Lay hold of eternal life
Bishop Peter Muhich
Homily from the Televised Mass, NewsCenter1
Twenty-sixth Sunday in Ordinary Time, September 25, 2022
Lay hold of eternal life, to which you have been called.
I love the colors of fall. Don’t you? While I mourn the loss of summer, briefly in early September but once we get to middle to later part of September and early October, I’m pretty pleased to be in the season of autumn. But then there comes the realization that this beautiful time of the year is so temporary. Autumn beauty is fleeting only here for a short time, and then it falls to the ground to fade and be covered by the snows of winter. Unlike the bright green of spring that contains within itself promise of new life and the beauty of birth and growth, the reds and yellows and browns of fall all carry with them the proclamation of death. A beauty of a different sort – a passing away.

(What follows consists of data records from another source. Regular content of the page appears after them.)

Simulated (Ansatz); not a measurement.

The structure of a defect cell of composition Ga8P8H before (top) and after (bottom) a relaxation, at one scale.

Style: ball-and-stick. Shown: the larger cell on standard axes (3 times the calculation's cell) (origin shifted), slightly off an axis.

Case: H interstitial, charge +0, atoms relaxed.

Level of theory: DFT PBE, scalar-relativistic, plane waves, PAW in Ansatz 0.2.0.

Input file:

The warnings of the readings for this Sunday fit well with these autumn days. They are sobering but, if headed, also consoling reminders of our citizenship in heaven and the beauty that flowers in us when we die to this world when we treat its beauty and pleasures and riches like the fall colors. Wonderful, but not lasting. Gifts not to be grasped at, but appreciated, shared and held up as glimpses of future glory. For God has given the things of this world to us not as ends in themselves, but as signs of eternal goodness.
They are to help us on our way to heaven but not lull us into earthly complacency which we see very clearly in our first reading from the book of the prophet Amos. They’re so lulled by their earthly pleasures and riches that they don’t realize the impending peril they’re in. Well, the good things of this world are given to help us on the way to heaven not to lull us into complacency. Unfortunately, like the rich man in the Gospel today, we often mistake the things of this world for their creator and, over time, place our confidence in them instead of their author. This is an eternally catastrophic mistake. Because if we try to hold on to earthly riches, we find that they eventually just slip through our fingers.
We also find that our quest for the things of this world has done something truly tragic. It has brought us a ticket, a one-way ticket, to the wrong side of the great chasm that the Lord Jesus speaks of in the Gospel parable. The chasm which separates God and those who love him from those who have chosen to love something and someone else.
The Gospel passage from Luke comes as part of this series of lessons we’ve been receiving from the Lord as he makes his journey to Jerusalem. Since the middle of June, so almost three months now, we have been with the Lord since he’s turned to the south to culminate his earthly mystery, Kenos, in his passion and death on a cross and then his glorious resurrection. He takes his disciples with him to make his pilgrimage from death to life. And in the liturgy, we join them. Intentionally, the church has joined them each week, to learn these lessons of discipleship.
The lesson this Sunday is that what we do in this passing world matters. Don’t be lulled into thinking that it doesn’t. Clinging to the things of this world is literally a dead end. Imitating the Lord’s infinite generosity has value that lasts. Using the things of this world wisely and generously, every day, is the measure of our membership in God’s eternal kingdom of truth and peace and love.
So, this Sunday’s lesson — pretty very straightforward. Learn the lesson of the fall colors, and share what we have while it lasts. Help those in need. Appreciate earthly beauty and wealth but realize that it is fleeting and instead lay hold of eternal life to which we are called.